J. R. Boynton

Content Management Systems

Abstract: Content management systems are key to running an efficient website. Keep the development group out of the loop on updating content, and you will move ever so much faster. “Content” doesn’t need the same kind of source control that scripts and templates need. Specific design suggestions follow.

First: you must have a content management system (CMS). Second: use your own technology. If you use ASP or JSP or Cold Fusion, build your CMS in that. Same if you use Java, Python, whatever.

Why use your own site technology? Because you want to minimize the number of skillsets (teams) required to operate your business. For each technology, you probably need three people: what if one quits, and one gets sick? You can live in fear, of course.... A CMS in your site technology also gives you a place to train new people: new features in a CMS are probably allowed to take longer than new features the website, so there’s time for a new employee to learn, and then get it right before letting people use it. On your external website, you probably have to get it right the first time.

What is “Content”?

For this essay, I’m really considering content that flows through the site independently of the development group... that doesn’t affect templates, scripts, global navigation, etc. Think of a newspaper site. The articles and article-related images are “content” by this definition, while the logo and images related to navigation are different: if the newspaper site gets a new “look and feel” the content will stay the same, but many images and even some text will change. This essay is about the content that wouldn’t be affected by look and feel changes.

Approaches to Content Management “Solutions”
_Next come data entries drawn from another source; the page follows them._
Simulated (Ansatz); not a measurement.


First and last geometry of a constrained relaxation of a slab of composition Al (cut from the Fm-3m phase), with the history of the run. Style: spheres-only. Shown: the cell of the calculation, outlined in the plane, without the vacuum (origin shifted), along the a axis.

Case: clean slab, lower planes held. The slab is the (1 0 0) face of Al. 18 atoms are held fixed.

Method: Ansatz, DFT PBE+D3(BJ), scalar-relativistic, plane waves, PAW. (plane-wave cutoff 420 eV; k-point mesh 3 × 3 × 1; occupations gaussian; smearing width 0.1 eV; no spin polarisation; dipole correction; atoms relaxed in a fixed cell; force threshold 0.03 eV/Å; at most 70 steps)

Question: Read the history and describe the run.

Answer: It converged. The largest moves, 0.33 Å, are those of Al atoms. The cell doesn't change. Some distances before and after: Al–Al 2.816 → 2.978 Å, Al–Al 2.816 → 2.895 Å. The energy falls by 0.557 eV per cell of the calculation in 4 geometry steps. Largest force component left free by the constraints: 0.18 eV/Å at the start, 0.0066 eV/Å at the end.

Old-fashioned content management software companies that sold huge systems to giant corporations are still in the game. Documentum comes to mind. I’m not entirely sure Arbor Text falls into that category. My general impression is that they are very powerful, but far more than you need for a website, and probably not nearly fast enough to develop for to keep up with the internet pace.

Source control systems are more than you need for content management. Visual Source Safe, CVS, TeamSite, ClearCase are all very fine when you have lots of programmers working on code with interdependencies, but the content creators won’t appreciate the overhead, and I don’t think the overhead buys you anything, relative to a much simpler system. Overhead: every writer/editor has to learn to use and understand the source control system. Most people won’t like to use a command line interface. There’s also the “per seat” cost of the big systems. Maybe everyone in your company needs a “seat”. The price can be very high. Or you exclude as many people as possible from the system, which is also not so good.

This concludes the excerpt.